David Miller
1942–2024 · English
English philosopher and exponent of critical rationalism who developed defects in Popper’s verisimilitude theory.
In the record
- Born
- 1942, Watford
- Training
- Logic and scientific method at the London School of Economics; research assistant to Karl Popper
- Affiliation
- Critical rationalism; University of Warwick Department of Philosophy
Key works
- Croquet and How to Play It (1966)
- Popper Selections (1985)
- Critical Rationalism: A Restatement and Defence (1994)
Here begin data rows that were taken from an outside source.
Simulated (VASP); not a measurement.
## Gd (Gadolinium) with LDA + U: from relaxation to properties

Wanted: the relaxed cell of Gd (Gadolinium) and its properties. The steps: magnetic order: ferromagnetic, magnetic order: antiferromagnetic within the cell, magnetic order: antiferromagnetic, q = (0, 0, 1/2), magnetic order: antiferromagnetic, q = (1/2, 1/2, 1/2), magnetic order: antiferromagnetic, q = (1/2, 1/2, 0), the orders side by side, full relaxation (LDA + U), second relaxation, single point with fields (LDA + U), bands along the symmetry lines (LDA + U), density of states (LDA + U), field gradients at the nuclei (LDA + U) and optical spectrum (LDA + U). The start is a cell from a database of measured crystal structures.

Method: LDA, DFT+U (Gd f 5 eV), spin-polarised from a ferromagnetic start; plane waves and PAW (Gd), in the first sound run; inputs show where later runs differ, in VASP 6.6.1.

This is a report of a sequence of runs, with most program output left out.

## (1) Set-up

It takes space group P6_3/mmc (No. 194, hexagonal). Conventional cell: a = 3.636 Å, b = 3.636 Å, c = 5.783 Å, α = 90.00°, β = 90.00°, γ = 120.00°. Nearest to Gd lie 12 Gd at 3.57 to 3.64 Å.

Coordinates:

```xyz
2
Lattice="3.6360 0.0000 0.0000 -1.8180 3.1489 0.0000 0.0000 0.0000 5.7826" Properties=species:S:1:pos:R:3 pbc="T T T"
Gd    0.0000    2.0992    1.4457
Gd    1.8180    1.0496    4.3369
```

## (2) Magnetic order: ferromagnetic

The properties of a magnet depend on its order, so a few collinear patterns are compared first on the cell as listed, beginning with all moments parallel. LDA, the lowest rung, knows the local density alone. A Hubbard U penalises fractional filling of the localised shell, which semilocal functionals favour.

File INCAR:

- Out of Error: Further Essays on Critical Rationalism (2006)
Sebastian reads Miller
There is a David Miller in the Popperian lineage — a philosopher of critical rationalism, defender of verisimilitude, someone who found real problems in Popper’s formal arguments and did the technical work to say so with precision. That figure matters in the philosophy of science, and the work of critique-within-a-tradition is not small. But the depth-psychology library held here does not cross into analytic epistemology, and Miller’s project — the logic of falsification, the formal measure of truth-approximation, the defense of rationalism against its critics — lives outside the gravitational field of Jung, Hillman, Corbin, and the figures whose thinking seba.health is built to amplify. Linking him to another thinker in this lineage would manufacture a connection the texts do not support. When a question about Popperian philosophy of science arrives at this address, the honest move is to name the limit and redirect: the tradition this site reads does not run through critical rationalism.